Hip artisan cafés are all the rage now. Common Man Stan, the CBD outpost of speciality coffee purveyors Common Man Coffee Roasters, is upping its game by partnering with Drunken Farmer, a travelling natural wine bar, to transform the café into a wine bar cum bistro come sundown.
A novel two-in-one concept by the Spa Esprit Group, the café's daytime pastel backdrop of pale wood, rattan, marble and raw cement cleverly morphs at dusk every Tuesday to Saturday into an intimate space lit by vibrant neon signs and projections of vintage silent cinema onto the walls while printed roller blinds featuring visuals of kung-fu masters are unscrolled, cushions with kitschy prints scattered onto seats, and the nighttime bar vibes completed with the hanging of a Noren curtain at the entrance.
Not to be sneered at is the menu of dishes anchored on naturally leavened sourdough, with pairings of natural wines sourced all the way from Europe to South America, presented by chef de cuisine Paul Albert, whom I first met at a Tiong Bahru Bakery Diner tasting event where I fell in love with his sourdough creations using a 159-year-old starter that he brought from Brazil. Each dish on Drunken Farmer’s small-plates menu is handcrafted with slow-fermented ingredients made entirely from scratch by Chef Albert.
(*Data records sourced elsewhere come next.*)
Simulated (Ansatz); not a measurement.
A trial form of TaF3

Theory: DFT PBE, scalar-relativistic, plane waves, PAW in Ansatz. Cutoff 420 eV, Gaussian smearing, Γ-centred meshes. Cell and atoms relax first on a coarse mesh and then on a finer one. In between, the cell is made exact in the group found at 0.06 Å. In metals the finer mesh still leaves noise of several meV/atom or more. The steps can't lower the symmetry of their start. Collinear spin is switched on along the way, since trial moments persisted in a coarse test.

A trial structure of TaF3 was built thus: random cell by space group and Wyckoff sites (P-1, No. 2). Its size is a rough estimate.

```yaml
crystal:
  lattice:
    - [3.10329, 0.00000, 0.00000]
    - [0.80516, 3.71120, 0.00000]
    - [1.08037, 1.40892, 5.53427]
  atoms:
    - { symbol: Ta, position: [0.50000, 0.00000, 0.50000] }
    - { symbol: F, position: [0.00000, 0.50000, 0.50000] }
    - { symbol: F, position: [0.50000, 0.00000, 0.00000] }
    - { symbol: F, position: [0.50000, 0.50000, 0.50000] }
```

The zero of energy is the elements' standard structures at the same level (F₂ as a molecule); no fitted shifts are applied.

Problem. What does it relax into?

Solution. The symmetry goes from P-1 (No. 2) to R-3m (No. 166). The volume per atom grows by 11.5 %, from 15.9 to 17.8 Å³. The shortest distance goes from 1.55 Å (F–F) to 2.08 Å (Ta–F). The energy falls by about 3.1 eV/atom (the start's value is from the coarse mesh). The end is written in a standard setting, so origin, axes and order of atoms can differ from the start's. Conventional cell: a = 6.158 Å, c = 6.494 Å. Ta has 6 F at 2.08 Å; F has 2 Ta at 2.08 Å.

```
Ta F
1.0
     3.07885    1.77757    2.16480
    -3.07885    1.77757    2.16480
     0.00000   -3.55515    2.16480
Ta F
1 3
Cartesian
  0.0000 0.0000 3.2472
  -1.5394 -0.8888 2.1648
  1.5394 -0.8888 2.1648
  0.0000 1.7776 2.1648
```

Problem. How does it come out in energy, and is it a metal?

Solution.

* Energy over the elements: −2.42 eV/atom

I had to keep reminding myself not to overstuff on the freshly baked Sourdough "Couvert" (SGD12), a basket of naturally-leavened sourdough loaves along with house churned butter, pickles fermented from scratch and smoked Maldon salt; its wicked addictiveness quietly creeping up on you. Sourdough Karaage (SGD20) features a slow-marinated chicken thigh coated with crisp tangy batter made using sourdough discard, served with a side of kimchi mayonnaise — ideal finger food for wines. Fans of pizza will be more than delighted by the Neapolitan style pizzas that exhibit chewy, airy crusts created through 30 hours of fermentation — my favourite is the classic Margherita (SGD20).
Local ingredients play leading roles in the food: the cheese in the Heirloom Tomato Salad (SGD16) is made from goat's milk from Hay Dairies, wonderfully balanced by the acid of the basil oil made using fresh basil plucked from Open Farm Community's garden — this seductively pungent dish was well-matched with a Supernova 2019 Orange wine produced by Domaine Danjou-Banessy, its intense aroma of tropical fruits and herbs of the Muscat grapes adding a fine balance to the richness of the dish.
But of course, the stars here are the over 80 natural, organic, biodynamic and sustainably farmed labels sourced straight from winemakers from France, Italy, Chile and Spain expertly curated by Eduardo Bayo, a natural wine expert hailing from Montreal, Canada. My pet pairing of the evening was the Squid Ink Crackers (SGD13) concocted from the discarded heads and shells of prawns, topped with soy-marinated sago pearls to mimic the texture of caviar that went very well with a Brutal Ancestral 2019, a dry sparkling wine from Spain made from aromatic grapes of Moscatel and Macabeo; its salinity and bubbles making a harmonious union with the crispy snack.
Other noteworthy tipples are the Lise et Bertrand Jousset's 'Vilain P'tit Ch'nin', a vibrant and refreshing Loire Valley Chenin blanc hand-harvested from vines grown on terroir that are free of herbicides or pesticides, and the Domaine Christian Binner's 'Si Rose', a cross between Pinot Gris and Gewürztraminner wafting a fresh and floral bouquet of rose petals.
The Drunken Farmer is a worthy addition to the burgeoning number of pubs and izakayas along vibrant Stanley Street. An innovative and well-executed menu combined with the extensive selection of natural wines make this gastropub an easy place to chill, the planting of its roots at Common Man Stan a nod to the coming of the natural wine movement.